I am not sure that the issue is actually the prefixes, but here goes.
I have these two rules in my grammar (among many others)
DOT_T : '.' ;
AND_T : '.AND.' | '.and.' ;
and I need to parse strings like this:
a.eq.b.and.c.ne.d
c.append(b)
this should get lexed as:
ID[a] EQ_T ID[b] AND_T ID[c] NE_T ID[d]
ID[c] DOT_T ID[append] LPAREN_T ID[b] RPAREN_T
the error I get for the second line is:
line 1:3 mismatched character "p"; expecting "n"
It doesn't lex the . as a DOT_T but instead tries to match .and. because it sees the a after ..
Any idea on what I need to do to make this work?
UPDATE
I added the following rule and thought I'd use the same trick
NUMBER_T
: DIGIT+
( (DECIMAL)=> DECIMAL
| (KIND)=> KIND
)?
;
fragment DECIMAL
: '.' DIGIT+ ;
fragment KIND
: '.' DIGIT+ '_' (ALPHA+ | DIGIT+) ;
but when I try parsing this:
lda.eq.3.and.dim.eq.3
it gives me the following error:
line 1:9 no viable alternative at character "a"
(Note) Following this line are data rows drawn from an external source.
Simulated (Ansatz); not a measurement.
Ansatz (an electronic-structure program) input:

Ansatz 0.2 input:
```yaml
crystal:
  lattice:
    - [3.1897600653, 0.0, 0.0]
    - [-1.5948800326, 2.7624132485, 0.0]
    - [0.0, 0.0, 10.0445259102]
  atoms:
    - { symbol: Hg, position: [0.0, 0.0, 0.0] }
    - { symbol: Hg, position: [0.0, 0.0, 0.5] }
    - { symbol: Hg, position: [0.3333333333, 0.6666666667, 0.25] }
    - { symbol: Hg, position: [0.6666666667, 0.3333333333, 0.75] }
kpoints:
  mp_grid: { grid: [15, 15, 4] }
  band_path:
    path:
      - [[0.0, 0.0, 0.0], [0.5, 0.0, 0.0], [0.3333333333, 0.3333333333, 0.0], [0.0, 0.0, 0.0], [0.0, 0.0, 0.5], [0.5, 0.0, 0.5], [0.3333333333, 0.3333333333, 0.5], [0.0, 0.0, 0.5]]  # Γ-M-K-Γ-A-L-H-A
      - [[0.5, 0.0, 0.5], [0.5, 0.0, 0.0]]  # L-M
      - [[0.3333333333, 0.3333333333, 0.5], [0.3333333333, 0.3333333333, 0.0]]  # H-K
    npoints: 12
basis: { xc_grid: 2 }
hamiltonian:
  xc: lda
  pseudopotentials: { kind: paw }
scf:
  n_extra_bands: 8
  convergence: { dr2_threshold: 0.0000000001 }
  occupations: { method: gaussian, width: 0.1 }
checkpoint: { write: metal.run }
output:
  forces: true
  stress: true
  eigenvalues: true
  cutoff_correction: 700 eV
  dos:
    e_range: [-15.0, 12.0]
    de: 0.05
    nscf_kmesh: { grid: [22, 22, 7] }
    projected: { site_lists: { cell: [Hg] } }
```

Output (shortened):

while lexing the 3. So I'm guessing the same thing is happening as above, but the solution doesn't work in this case :S Now I'm properly confused...
Yes, that is because of the prefixed '.'-s.
Whenever the lexer stumbles upon ".a", it tries to create a AND_T token. If the characters "nd" can then not be found, the lexer tries to construct another token that starts with a ".a", which isn't present (and ANTLR produces an error). So, the lexer will not give back the character "a" and fall back to create a DOT_T token (and then an ID token)! This is how ANTLR works.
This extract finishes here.